Every Tuesday and Thursday in 2011, the GOOD team has pledged to take turns to cook and share a big bowl of soup or salad.
Today's GOOD Lunch salad was prepared by Lisa Riggs and was inspired by a recipe on the Scandi Foodie blog.
Pear Cinnamon Couscous
Makes 10-12 servings
21 oz. couscous
4 tablespoons olive oil
28 oz. boiling water
3 teaspoons cinnamon
1 teaspoon sea salt
Zest of one orange
Juice of one orange
8 pears sliced thinly
2 handfuls of figs
1 cup of pecans
Extra lemon juice
Fresh mint and orange slices to serve
• Boil a large pot of water
• Meanwhile, mix olive oil, couscous, cinnamon, and salt together in a bowl
• Pour boiling water over couscous mixture and cover with lid and leave for 5-10 minutes
• Use a fork to fluff the couscous
• Add orange zest, juice, pears, figs, pecans, and lemon juice and toss gently
• Top with mint and orange to serve
How did our salad rate in terms of taste and cost and prep time?

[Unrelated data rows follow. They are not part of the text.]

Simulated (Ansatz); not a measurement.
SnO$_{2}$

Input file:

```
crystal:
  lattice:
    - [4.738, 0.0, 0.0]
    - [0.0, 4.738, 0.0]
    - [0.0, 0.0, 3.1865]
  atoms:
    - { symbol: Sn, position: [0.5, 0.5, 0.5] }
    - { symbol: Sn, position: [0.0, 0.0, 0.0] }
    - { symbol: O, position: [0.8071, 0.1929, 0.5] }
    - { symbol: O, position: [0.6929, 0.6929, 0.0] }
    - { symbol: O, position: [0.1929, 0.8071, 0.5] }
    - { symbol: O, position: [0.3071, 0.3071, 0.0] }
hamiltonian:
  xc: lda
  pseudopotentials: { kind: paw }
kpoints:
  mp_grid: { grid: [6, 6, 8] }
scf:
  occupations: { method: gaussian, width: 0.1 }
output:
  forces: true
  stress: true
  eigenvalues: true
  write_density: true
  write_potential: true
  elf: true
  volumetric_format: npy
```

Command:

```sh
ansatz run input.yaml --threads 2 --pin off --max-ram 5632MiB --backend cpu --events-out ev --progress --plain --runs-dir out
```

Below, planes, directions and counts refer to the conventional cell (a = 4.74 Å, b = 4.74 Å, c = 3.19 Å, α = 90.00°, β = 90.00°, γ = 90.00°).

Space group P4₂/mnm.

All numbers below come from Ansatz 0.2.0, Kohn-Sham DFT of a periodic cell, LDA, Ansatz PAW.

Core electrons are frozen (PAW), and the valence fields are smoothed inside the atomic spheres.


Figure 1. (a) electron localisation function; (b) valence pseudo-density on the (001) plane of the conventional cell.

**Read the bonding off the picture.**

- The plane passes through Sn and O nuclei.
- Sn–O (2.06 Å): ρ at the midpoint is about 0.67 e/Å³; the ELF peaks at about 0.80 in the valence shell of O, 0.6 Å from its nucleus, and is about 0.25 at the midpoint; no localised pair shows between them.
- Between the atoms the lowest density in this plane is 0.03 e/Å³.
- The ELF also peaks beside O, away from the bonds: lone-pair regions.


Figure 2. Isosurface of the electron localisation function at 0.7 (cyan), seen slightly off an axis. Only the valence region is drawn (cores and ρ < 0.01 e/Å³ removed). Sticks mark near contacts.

Cost: $20 ($2 per serving)
Prep Time: 15-20 minutes, depending on how fast you chop
Taste: 3 stars
Spicy cinnamon and juicy fruit offered a sweet variation on an often more savory couscous salad. Leftovers make a great morning porridge, just heat up and pour some milk on!
Every Tuesday and Thursday during 2011, the GOOD team will cook and share a big bowl of healthy, vegetarian, seasonal soup or salad. This time last week we were enjoying Curried Egg Salad. The GOOD Lunch will explore new recipes that are easy to bring, serve and share in the workplace. We hope this will inspire you to make your office lunch a GOOD Lunch.